Taipei Mayor Ko Wen-je (柯文哲) yesterday said the capital needs NT$7.6 billion (US$250 million) to build public infrastructure at a legislative hearing on the Cabinet’s “Forward-looking Infrastructure Construction Project.”
The hearing, which focused on urban and rural construction, was presided over by Chinese Nationalist Party (KMT) Legislator Gao Jyh-peng (高志鵬) and attended by legislators, county commissioners and mayors.
The Cabinet has proposed setting aside NT$137.2 billion from the project’s budget of NT$890 billion for urban and rural construction projects throughout the nation.
Taipei has a well-developed healthcare system, making it the most suitable candidate for the funds earmarked for the project, Ko said.
Ko said that while he supports the project, the central government should more effectively distribute the funds.
“I know that many cities and counties came here looking to ‘grab money,’” Ko said. “Taipei is best-poised to carry out the ‘Forward-looking Infrastructure Construction Project’ as we do not set unrealistic goals or submit a barrage of budget requests.”
He said that Taipei wants only NT$7.6 billion of the budget to bolster efforts to expand the Taipei Fine Arts Museum, to maintain historically valuable buildings, build a biotechnology cluster in Nangang District (南港), to implement the “long-term care services program 2.0” and to create a “smart” underground pipeline management system.
Using the long-term care initiative as an example, Ko said that many of Taipei’s infrastructure projects do not just benefit the city, but the entire nation.
Taipei, with its well-developed healthcare system, is most likely to attain success in long-term care services, and the model it creates could be copied by other cities and counties, he said.
Similarly, works on display at the Taipei Fine Arts Museum are not only limited to Taipei artists, but artists nationwide, he said, while talking about a lack of exhibition space at the museum.
Taipei has the highest concentration — about one-fourth — of historic buildings in the nation and, if granted funds, the city government plans to use them to manage the capital’s historic buildings, which often are either illegally burned down by developers coveting the land on which they are located or integrated with coffee shops or restaurants to make a profit, Ko said.
Taipei plans to build a research and development center for biotechnology firms in Nangang that would play an important role in the nation’s industrial development, Ko said, adding that he hopes legislators would help Taipei lobby for central government funds for its construction.
Taipei residents often complain about the “perenial” road excavations scattered across the city, Ko said.
This is because agencies do not know where the underground pipelines have been laid, he said.

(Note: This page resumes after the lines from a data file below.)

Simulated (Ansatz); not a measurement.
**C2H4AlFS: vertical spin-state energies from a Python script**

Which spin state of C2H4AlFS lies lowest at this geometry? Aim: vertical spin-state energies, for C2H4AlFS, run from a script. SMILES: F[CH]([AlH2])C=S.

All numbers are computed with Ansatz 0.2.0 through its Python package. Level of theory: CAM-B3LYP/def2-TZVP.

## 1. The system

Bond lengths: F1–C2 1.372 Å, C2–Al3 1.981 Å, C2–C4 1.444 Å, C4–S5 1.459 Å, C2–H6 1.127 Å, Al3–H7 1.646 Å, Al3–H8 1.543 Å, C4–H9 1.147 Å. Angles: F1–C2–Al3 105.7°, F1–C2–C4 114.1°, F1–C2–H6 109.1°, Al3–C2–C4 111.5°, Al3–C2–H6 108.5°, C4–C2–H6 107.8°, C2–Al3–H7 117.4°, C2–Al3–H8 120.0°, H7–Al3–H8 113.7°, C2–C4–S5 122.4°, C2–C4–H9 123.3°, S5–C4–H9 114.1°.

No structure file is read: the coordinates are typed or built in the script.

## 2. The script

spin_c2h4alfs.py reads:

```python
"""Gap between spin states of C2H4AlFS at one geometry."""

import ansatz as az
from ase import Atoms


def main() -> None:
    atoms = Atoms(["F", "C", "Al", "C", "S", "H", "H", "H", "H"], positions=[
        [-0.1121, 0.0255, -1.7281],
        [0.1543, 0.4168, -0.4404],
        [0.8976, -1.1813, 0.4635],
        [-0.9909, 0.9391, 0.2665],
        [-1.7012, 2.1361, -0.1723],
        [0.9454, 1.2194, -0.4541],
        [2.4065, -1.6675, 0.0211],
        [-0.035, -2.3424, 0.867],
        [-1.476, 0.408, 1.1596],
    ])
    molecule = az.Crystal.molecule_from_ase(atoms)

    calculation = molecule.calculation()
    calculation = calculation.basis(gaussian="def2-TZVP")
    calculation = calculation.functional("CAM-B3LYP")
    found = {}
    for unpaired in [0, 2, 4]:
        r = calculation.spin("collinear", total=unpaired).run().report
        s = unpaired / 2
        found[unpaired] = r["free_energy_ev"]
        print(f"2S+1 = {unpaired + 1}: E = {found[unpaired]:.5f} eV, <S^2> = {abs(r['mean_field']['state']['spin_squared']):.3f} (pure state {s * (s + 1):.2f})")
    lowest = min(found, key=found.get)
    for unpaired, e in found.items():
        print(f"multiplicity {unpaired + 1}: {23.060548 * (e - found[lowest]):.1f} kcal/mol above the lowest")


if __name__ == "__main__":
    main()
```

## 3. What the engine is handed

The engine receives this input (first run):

The city began mapping underground pipelines in 2015, but since the project is still in its early stages it requires more funds, Ko said.
Hualien County Commissioner Fu Kun-chi (傅崑萁) said on the sidelines of the hearing that Taipei is blessed with the largest budget among all administrative regions and “does not need the money.”
“If Mayor Ko has not fully understood how to use Taipei’s resources, he can learn how to do so by visiting Hualien,” said Fu, who is considering running for Taipei mayor next year.